In his opening statement to a committee in Congress yesterday, Bernanke said the bleak issues must be dealt with “sooner rather than later.”
“We are looking very carefully at the economy, trying to judge whether or not the loss of momentum we’ve seen recently is enduring, and whether or not the economy is likely to continue to make progress,” he said to Washington. “The most effective way that Congress could help to support the economy right now would be to work to address the nation’s fiscal challenges in a way that takes into account both the need for long-run sustainability and the fragility of the recovery.”
Bernanke said that the first half of the year showed a disappointing decelerated pace of economic growth but he remained guarded over any plans to incite quantitative easing.
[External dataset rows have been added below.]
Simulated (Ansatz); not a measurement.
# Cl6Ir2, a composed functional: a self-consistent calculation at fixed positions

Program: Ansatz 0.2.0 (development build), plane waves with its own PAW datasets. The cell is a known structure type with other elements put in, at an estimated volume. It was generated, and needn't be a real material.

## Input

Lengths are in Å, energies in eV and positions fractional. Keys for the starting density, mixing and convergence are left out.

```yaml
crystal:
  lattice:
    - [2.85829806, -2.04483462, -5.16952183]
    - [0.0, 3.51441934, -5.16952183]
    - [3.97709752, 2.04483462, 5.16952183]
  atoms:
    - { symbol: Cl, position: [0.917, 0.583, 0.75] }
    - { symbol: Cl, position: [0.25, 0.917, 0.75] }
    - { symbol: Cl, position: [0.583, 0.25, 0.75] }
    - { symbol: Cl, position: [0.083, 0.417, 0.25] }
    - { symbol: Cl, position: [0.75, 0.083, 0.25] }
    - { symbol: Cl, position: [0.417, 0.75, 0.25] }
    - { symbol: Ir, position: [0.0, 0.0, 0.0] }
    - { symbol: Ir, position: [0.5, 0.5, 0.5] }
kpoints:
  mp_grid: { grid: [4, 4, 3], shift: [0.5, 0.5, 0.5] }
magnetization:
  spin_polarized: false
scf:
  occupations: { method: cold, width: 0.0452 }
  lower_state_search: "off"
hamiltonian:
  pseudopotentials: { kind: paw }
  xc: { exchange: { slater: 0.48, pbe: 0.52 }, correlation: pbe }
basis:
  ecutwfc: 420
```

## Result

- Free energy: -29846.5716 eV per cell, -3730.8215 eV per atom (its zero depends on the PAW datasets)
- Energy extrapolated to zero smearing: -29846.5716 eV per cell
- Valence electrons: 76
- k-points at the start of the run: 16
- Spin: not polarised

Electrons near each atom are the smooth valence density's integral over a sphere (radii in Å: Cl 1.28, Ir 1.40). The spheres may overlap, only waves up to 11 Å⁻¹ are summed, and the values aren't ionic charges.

Instead, he outlined several options of easing tools that could be introduced, including the use of so-called ‘discount windows’ for direct lending to banks. Different types of purchase programmes like Treasuries and mortgage-backed securities could also be a logical solution.
“We haven’t really come to a specific choice at this point,” he said.
Slow progress is being made in reducing an 8.2 percent unemployment rate in the US, with overall net job creation in June falling to 80,000. According to Bloomberg, the most recent economic data “shows the recovery is cooling,” with falls in consumer retail sales for the third consecutive month.
Bernanke also told the Senate it’s not clear yet whether any US banks were involved in the Libor rates scandal, but said the misreporting of the benchmark is “very troubling,” and he didn’t have full confidence in the system yet.
“The investigations took place, but they were taken up quite quickly by not the Fed, which is a safety and soundness regulator, but by the authorities that had the most direct responsibility for those issues,” he said.
“The Libor system is structurally flawed, and an international effort is needed to fix the problem.”
The markets opened cautiously this morning, with the FTSE Eurofirst up 0.3 percent. The FTSE All-World also reported a mild gain of 0.2 percent. However, the euro is down by 0.1 percent to $1.2280, as Italian 10-year bonds stick just above six percent.